Debates in Washington over expenditures associated with military-related bid protests are fueling new legislation that could curtail protest efforts. The Government Accountability Office (GAO) handles bid protests filed by entities challenging Department of Defense contract awards. Any bid protest filed by a disgruntled proposer that did not win a military contract is filed at the GAO, and the GAO’s budget is regulated by Congress because it is a part of the Department of Defense. In an effort to conserve finances and to minimize frivolous protests, both the House and Senate Armed Services Committees have begun inquiring into new legislation to curb expensive bid protests at the GAO.

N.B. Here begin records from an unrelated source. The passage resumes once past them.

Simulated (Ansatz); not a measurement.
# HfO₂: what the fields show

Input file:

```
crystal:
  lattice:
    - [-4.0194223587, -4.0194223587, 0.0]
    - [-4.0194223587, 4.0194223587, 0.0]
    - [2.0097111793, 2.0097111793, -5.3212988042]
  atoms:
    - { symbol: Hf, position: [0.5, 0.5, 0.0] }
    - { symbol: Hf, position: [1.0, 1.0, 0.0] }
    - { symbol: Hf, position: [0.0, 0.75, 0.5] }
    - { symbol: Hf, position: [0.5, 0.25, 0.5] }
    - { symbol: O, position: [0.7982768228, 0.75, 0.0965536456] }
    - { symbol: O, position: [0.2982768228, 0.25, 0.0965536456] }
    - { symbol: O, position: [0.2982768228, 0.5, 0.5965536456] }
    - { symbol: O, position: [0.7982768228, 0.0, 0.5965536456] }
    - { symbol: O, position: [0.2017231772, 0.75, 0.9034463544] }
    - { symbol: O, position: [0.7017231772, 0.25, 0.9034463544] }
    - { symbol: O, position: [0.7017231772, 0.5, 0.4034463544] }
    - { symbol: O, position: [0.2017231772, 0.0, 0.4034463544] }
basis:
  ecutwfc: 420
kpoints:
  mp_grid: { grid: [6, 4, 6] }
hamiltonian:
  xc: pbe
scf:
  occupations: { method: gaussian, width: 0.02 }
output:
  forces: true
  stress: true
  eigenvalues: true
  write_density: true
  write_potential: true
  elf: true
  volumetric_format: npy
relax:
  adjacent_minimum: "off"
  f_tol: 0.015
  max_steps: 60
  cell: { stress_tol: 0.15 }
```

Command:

The House Armed Services Committee (HASC) intends to employ an independent body to review the GAO bid protest process and to survey the duration of bid protests, specifically with regards to protests filed by incumbent contractors. Why the focus on incumbent contractors? The GAO employs an “automatic stay” upon filing a bid protest. The automatic stay forecloses the agency from finalizing a contract with the winning bidder until after the protest concludes. Thus, the automatic stay forces an agency to enter into interim contracts with the incumbent entity while the protest is ongoing. Some ponder whether, because of the automatic stay’s power, incumbent entities file bid protests to preserve a few more months of revenue, regardless of the merits of the protest.

The Senate Armed Services Committee (SASC) has released its bill which goes beyond studying the impact of bid protests. The SASC’s legislation targets “serial protestors” and attempts to place disincentives and incentives to limit such protests. There are three notable changes to existing GAO bid procedures in the SASC bill.

First, the SASC proposes to revise the GAO’s jurisdiction over task and delivery protests by simply taking away its jurisdiction to hear such cases. The SASC proposes to, instead, submit task and delivery protests to an ombudsman appointed by the Department of Defense. While this option exists today, it is hardly used because the process is unpredictable and the outcome is said to be subject to internal agency politics.

Second, in an effort to target “serial protestors,” the SASC has proposed to enforce the “English rule” which, traditionally, mandates that the loser pay all costs associated with the winner’s case. In this context, the provision would require large contractors to pay all costs incurred by the GAO for processing any protest where all of the elements of the protest are denied. This rule, however, assumes that all unsuccessful protests were filed frivolously. Moreover, it is not clear whether this provision would dissuade “serial protesters” as these protestors can utilize other avenues—like alternative dispute resolution or withdrawing protests before the issuance of an opinion—without having to pay fees for losing.

Finally, the SASC proposes to disincentivize frivolous protests filed by incumbent contractors that take advantage of the GAO’s automatic stay. Where an incumbent contractor’s protest results in the issuance of interim payments to itself, any payment issued in excess of actual costs incurred by the incumbent would be held in escrow pending the outcome of the protest. If the incumbent contractor is successful, the funds will be released to the incumbent. If the incumbent contractor is not successful, the withheld funds are released to the awardee of the protested contract. This provision, undoubtedly, raises numerous legal questions that will be ironed out when the House and Senate committees eventually come together to determine the final proposed language.

Of course, the President holds veto power over Congressional bills, and the President’s administration has already threatened to veto other provisions of legislation relating to the Department of Defense’s budget.